Givens's detractors will say that while individually none of the above-mentioned failings is a high crime, together they describe a really rotten person. Sorry, but it doesn't add up that way to me.
Although it is tempting to dismiss the Tyson-Givens affair as low comedy, the vehemence of the attacks on Givens is disturbing. Nor is she the only beautiful actress involved with an athlete who has been subjected to the slings and arrows of the press and sports fans. For instance, in the December issue of Esquire, Mike Lupica, a New York Daily News sports columnist, makes predictions for 1989. One of them: "[A new TV] show will be called The Gold-Digging Girls and will star Robin Givens, Janet Jones (Mrs. Wayne Gretzky), and Tatum O'Neal (Mrs. John McEnroe). The story will revolve around three mediocre young actresses who become big stars simply by marrying high-profile millionaire athletes. Each week they will meet and compare magazine covers, party invitations, and the rare job opportunities."
That's tame compared with some of the rantings by Canadian newspapers about "Jezebel Janet" after Gretzky went from the Edmonton Oilers to the Los Angeles Kings, a move wrongly thought to have been caused by Jones. Rushing to their defense like this is as insulting to the athletes as it is to the women. It implies that they're too dumb to realize their careers and personal lives are being destroyed by female predators.

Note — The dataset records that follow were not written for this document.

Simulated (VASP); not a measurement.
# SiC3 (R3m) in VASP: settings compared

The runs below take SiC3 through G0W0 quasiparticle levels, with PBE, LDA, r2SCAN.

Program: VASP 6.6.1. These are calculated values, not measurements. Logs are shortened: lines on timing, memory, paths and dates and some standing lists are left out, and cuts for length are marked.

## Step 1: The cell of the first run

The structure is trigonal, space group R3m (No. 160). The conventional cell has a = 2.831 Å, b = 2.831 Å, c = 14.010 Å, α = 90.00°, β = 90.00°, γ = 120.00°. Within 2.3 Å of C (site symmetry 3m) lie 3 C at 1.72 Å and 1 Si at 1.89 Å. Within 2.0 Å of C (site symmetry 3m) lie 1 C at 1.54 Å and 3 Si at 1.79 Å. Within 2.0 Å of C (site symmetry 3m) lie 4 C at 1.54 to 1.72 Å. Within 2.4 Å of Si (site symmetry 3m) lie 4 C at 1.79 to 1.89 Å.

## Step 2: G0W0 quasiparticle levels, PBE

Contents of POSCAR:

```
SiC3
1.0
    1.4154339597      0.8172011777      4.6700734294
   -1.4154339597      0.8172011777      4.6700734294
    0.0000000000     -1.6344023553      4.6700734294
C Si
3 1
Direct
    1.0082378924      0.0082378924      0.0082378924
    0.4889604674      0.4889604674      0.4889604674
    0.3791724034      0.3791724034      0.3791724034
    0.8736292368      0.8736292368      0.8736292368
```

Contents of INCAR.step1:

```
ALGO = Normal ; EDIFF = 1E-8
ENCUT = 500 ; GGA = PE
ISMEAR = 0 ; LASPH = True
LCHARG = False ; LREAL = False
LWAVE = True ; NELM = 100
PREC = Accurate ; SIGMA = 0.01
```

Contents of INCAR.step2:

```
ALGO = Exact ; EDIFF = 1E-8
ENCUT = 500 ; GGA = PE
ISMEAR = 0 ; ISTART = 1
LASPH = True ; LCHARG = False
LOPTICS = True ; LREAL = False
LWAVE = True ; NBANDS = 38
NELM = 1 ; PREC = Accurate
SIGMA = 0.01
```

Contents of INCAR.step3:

A swirl of nasty rumors and suspicions surrounds the Tyson-Givens mess. In sorting them out, it helps to keep in mind a few things:
•Sometimes we fall deeply in love with the wrong people. This happens even to those of us who aren't stupid or evil.
•It's tough enough to gauge a marriage when you're half of the couple in question. It's well-nigh impossible to judge what's going on from the outside.
•When sportswriters start talking about love and marriage, at least one of your eyebrows should automatically rise.